No, No, We're Not Gods!

This devotional is based on Acts 14 that is read in accordance with the Revived by His Word initiative of the General Conference of Seventh-day Adventists.
What an excellent problem it would be to have to be telling folk today - 'No, no, we're not gods!' - not because we coyly seek praise or behave with any subtle air of superiority, but simply that we give Holy Spirit-powered service. So where Matt. 5: 16 says, "Let your light so shine before men that they may see your good works and glorify your Father which is in heaven," doesn't it come alive where what you do evokes the desire in others to worship, and your job is to simply DIRECT that worship to God? Oh that we would draw some of the worship being offered in the world today, and redirect it to He who alone deserves it.

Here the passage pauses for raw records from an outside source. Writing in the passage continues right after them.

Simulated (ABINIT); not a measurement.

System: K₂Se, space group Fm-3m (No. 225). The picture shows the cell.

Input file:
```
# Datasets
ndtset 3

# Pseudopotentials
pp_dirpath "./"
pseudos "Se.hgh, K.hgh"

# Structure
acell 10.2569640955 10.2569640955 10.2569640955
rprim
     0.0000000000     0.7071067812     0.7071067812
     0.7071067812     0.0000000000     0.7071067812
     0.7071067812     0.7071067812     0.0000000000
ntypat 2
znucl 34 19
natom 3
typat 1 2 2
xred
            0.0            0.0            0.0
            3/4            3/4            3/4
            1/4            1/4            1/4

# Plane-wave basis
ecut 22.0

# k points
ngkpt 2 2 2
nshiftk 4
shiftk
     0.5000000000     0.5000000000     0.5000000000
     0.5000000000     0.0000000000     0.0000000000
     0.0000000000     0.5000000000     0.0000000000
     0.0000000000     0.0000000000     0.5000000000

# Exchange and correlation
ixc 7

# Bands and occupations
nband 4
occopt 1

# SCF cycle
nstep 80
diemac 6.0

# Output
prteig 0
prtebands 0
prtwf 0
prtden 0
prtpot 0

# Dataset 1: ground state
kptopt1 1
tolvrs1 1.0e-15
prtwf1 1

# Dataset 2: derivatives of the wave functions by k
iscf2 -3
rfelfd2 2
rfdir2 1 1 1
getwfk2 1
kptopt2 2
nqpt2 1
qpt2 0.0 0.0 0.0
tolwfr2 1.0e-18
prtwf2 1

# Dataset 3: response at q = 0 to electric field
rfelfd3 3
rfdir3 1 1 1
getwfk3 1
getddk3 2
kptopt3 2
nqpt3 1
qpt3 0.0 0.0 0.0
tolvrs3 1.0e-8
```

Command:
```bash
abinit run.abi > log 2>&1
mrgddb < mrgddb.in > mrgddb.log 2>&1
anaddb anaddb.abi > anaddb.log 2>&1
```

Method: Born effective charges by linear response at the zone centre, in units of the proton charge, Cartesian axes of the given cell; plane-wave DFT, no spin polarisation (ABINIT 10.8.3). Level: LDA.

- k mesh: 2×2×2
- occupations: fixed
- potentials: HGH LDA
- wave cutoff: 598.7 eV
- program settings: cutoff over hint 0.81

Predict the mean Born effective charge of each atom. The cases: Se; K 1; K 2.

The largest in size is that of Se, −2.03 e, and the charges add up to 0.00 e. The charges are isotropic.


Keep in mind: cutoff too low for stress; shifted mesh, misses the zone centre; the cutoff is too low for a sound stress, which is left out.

From Worship to 'War-ship'
"But Jews came from Antioch and Iconium, and having persuaded the crowds, they stoned Paul and dragged him out of the city, supposing that he was dead." Acts 14: 19
How does a crowd get from wanting to offer sacrifice to these "gods among us," (Acts 14: 11) to stoning Paul to the point of death and throwing him out of town? That should only be possible if these guys were found out to be frauds - and that's very likely the case that these opposing Jews successfully made. Familiar scene? Should be. Only a few days before He was crucified, Jesus was hailed by the very people who, "Took branches of palm trees, and went forth to meet him, and cried, Hosanna: Blessed is the King of Israel that cometh in the name of the Lord." It is very likely that some of the very individuals who instigated Paul's stoning were the very ones who are here described, "And when the chief priests and scribes saw the wonderful things that he did, and the children crying in the temple, and saying, Hosanna to the son of David; they were sore displeased." Matt. 21: 15. They would later lead the crowd to ask that Jesus be crucified (John 19: 6).
Think it not Strange
Peter who himself faced this seemingly strange anomaly in his ministry said, "Beloved, think it not strange concerning the fiery trial which is to try you, as though some strange thing happened unto you," (1 Peter 4: 12). Paul and Barnabas were indeed reconciled to what they faced in ministry and encouraged those they shared with "to continue in the faith, and saying that through many tribulations we must enter the kingdom of God." Acts 14: 22.